Estimating File Availability

In order to compare the different replication algorithms discussed in [1], we must find a tractable and accurate method to compute file availability. A straightforward approach would be to divide the observed file uptime over the total simulation time. However, estimating file availability in this way has two disadvantages: First, the observed uptime value includes transient effects; specially when the simulation starts without any replication at all. Second, perhaps more significantly, we cannot simulate a long enough interval to observe a significant amount of downtime for highly available nodes. This effect causes the observed (past) file availability to be overly optimistic and noisy to predict future performance.
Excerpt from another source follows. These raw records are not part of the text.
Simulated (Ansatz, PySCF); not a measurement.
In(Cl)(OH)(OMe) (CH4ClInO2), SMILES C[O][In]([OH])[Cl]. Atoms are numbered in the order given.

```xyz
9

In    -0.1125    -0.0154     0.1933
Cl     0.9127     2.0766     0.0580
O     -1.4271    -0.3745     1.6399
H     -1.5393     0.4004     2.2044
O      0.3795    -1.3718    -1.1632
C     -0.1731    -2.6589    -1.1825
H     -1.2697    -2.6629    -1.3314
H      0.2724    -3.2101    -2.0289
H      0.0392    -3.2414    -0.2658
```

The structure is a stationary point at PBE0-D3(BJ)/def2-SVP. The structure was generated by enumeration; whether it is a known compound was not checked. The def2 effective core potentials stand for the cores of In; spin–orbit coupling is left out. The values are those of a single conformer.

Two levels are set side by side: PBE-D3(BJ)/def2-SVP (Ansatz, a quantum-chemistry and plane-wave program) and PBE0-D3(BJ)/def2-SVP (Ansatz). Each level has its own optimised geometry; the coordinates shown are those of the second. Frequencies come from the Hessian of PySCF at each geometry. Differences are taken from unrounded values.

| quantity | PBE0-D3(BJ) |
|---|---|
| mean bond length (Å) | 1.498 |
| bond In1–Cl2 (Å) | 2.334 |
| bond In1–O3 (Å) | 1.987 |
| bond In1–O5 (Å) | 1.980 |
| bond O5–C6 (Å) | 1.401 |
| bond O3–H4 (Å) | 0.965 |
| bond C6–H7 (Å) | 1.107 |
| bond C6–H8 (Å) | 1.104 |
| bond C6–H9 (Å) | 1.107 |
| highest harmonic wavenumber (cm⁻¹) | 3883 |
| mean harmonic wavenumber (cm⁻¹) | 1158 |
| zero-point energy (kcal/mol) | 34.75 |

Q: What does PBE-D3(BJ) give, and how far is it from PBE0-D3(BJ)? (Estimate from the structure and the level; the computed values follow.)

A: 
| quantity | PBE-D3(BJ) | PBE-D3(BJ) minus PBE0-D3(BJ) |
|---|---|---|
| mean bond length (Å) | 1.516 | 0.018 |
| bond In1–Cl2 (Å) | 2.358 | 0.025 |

In order to understand the different alternatives for estimating file availability, Figure 1 (below) presents the CDFs of several estimators obtained from the same arrangements on a commercial (CO) and a file sharing (FS) environments. First, the E curve is the full combinatorial estimator mentioned in Section 3. The full estimator computes all possible failure scenarios leading to data loss and therefore it becomes less tractable as the number of fragments increases. The BAM curve uses equation 1 from Section 3 combined with the measured availability of peers from the simulation; this is the estimator used in real-life by peers to drive the REP algorithm. The BAE estimator is like BAM but using the expected availability of peers as drawn from the node availability CDF. Finally, curve M is the measured availability after letting the algorithm run for sufficient time, which has the drawback mentioned above.

Using these results we can compare the different estimators. Notice that BAM and BAE are pessimistic with respect to E, while M is slightly optimistic. Since our simulations run for a fixed period of time (6 simulated months on average) we need to limit the estimated availability for files and nodes that were never unavailable. As we use 4 nines to limit the observed availability the results on Figure 1 are truncated at 4 and therefore we can not see a bigger difference between E and M.

The important conclusion that we draw from these results is that BAM, which is the only metric that can be computed in real time to drive the algorithm, is very accurate for low availability levels and always pessimistic with respect to other estimators.

 

File availability predicted by various methods compared against observed values for (a) CO at 1X, (b) CO at 1.5X, and (c) FS at 1X excess capacity. E is the use of the true combinatorial estimator, using the known expected availability of each individual peer. BAM is the use of equation 1 from Section 3, using the measured availability of peers from the simulation. BAE is the use of equation 1 but using the known expected availability of peers instead. Finally, M is the average measured file availability after letting the algorithm run for sufficient time.